Friday, September 2, 2011

Thoughts, Observations, and Dreams

Looking back over the last few months, I've noticed that I actually posted more during the school year than during the summer. I thought it'd be the other way around. What do you think that means? Well obviously it means that I did hardly anything but work this summer, and so didn't have a whole lot to post about. But now that school's starting, and I'll be off soon, I should have plenty to post about, right?

I'm sort of still in freak out mode about going off to London. Obviously it's going to be a hugely life-changing experience. They offer "debriefing" sessions with the school counselors for students who come back and have a hard time readjusting to life in the States. It doesn't get much more serious than that. Of course I look forward to all the neat things I'll be able to see and do, but I also worry about changes that will happen while I'm away. Changes to me and also to my family and friends. What if I come back and everything is different? What if I come back and I'm different? The little kid inside of me is comfortable with where she's at and doesn't want things to change. But the adult in me is crazy excited about the Sunday after next.

Studying abroad is supposed to "broaden my horizons" and "brighten my future," right? It'll be good for me. Get me out of my comfort zone and force me to grow up and be responsible. Because, honestly, college so far hasn't been super difficult, seeing as how I go to school 15 minutes away from my family and still live with my parents. Things have been pretty easy for me so far, because God has seen fit to bless me with so many awesome things. Decently-well-off and supportive family, full scholarship to a great school, steady job, fun friends, caring boyfriend. I'm super thankful that I have all these nice things to enjoy in my life. At the same time though, I find myself wondering who I am without them. Who am I, really? On my own, with my own strength, what am I capable of? Ever since college started, I've kind of wanted to shake things up a bit for myself. Do something crazy. Go on a road trip. Move far away and see how I react. I'm not trying to be ungrateful for all my blessings, and I apologize if I sound that way. I just want to test myself. See what I'm made of. Explore, and figure out what kind of person I am in my core. Am I crazy for wanting this? I dunno. But I guess that's enough angsting for now. Can't bore you guys for too long, eh?

Anyways, before I go, I wanted to share another odd dream I had, featuring this guy:


(that's Brian Austin Green as Derek Reese from "Terminator: The Sarah Connor Chronicles")

And also this guy:


(Laurence Fishburne as CSI Raymond Langston from "CSI: Crime Scene Investigation")
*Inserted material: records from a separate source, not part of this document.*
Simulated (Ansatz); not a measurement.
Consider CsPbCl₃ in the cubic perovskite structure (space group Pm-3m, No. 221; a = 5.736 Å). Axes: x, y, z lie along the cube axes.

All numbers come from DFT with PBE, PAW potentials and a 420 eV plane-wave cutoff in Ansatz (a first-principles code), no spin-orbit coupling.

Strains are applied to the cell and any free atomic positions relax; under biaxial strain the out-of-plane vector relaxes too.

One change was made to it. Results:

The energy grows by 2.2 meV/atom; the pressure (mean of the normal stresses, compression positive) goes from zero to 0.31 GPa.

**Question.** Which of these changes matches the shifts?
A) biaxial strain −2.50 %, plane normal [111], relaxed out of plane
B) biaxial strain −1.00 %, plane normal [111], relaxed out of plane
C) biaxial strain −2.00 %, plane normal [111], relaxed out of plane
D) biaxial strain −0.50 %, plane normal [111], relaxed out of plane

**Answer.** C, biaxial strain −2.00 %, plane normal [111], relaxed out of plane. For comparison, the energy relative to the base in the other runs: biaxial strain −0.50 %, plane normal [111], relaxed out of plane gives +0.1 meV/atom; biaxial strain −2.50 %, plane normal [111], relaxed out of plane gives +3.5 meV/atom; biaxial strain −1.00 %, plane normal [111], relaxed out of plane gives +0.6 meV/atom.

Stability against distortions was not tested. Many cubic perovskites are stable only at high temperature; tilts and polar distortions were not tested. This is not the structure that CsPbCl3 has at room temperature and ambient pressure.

So it's morning, and I'm in my kitchen getting some breakfast. Langston is there, cooking something on the stove, and Derek is sitting at the kitchen table, eating his breakfast and reading the newspaper or something like that. I open my fridge and grab a wine bottle, because who doesn't drink wine with breakfast, and pour myself a glass. I go over to the table and sit next to Derek. I start talking to him about something I can't remember at the moment, but it's gotta be something to do with current technology, because he says "I dunno, I never knew anything about that." And I'm like, "Oh yeah, you grew up during the war, so they didn't have stuff like that in the future." He goes back to reading his newspaper. "Hey, can I ask you something?" I ask him. He puts down his newspaper and gives me a look like I'm about to ask him where babies come from or something. "Yeah," he says cautiously. "What?" "How can you tell when a boy likes you?" Derek looks a little stunned and says something like, "Uh, well... I dunno. I guess if he gets all quiet when he's next to you or if he tries to protect you a lot, then you can safely assume he likes you." And I'm just like, "Oh. Really?" Derek shrugs and tries to go back to reading his paper. I kiss him on the cheek and say, "Thanks, Derek, you're an awesome uncle." Then I get up and bring my half-finished glass of wine back over to the fridge and giggle, because I'm slightly drunk already. "Man, I can't believe I'm drunk from half a glass of wine!" I say as I put the glass into the fridge for later. I head towards my bedroom, as Langston sits down at the table with his eggs or whatever. "I'm such a lightweight," I say and do a ballerina twirl, which makes Langston chuckle. 

That's about it. The dream was about to start getting into a scary part, but I can't really remember any details about it, other than there might have been mannequins involved, and at that point my little brother busted into my room and said he missed the bus, so I had to give him a ride to school. In any case, this dream was just really weird to me, because it was as if I was John Connor, but a girl instead of a boy (Johanna Connor? Joan Connor? Jane Connor? haha), and it also made me realize that CSI is starting up again soon. I also realize that if you don't watch CSI or Terminator: The Sarah Connor Chronicles, then this dream made less than a lick of sense.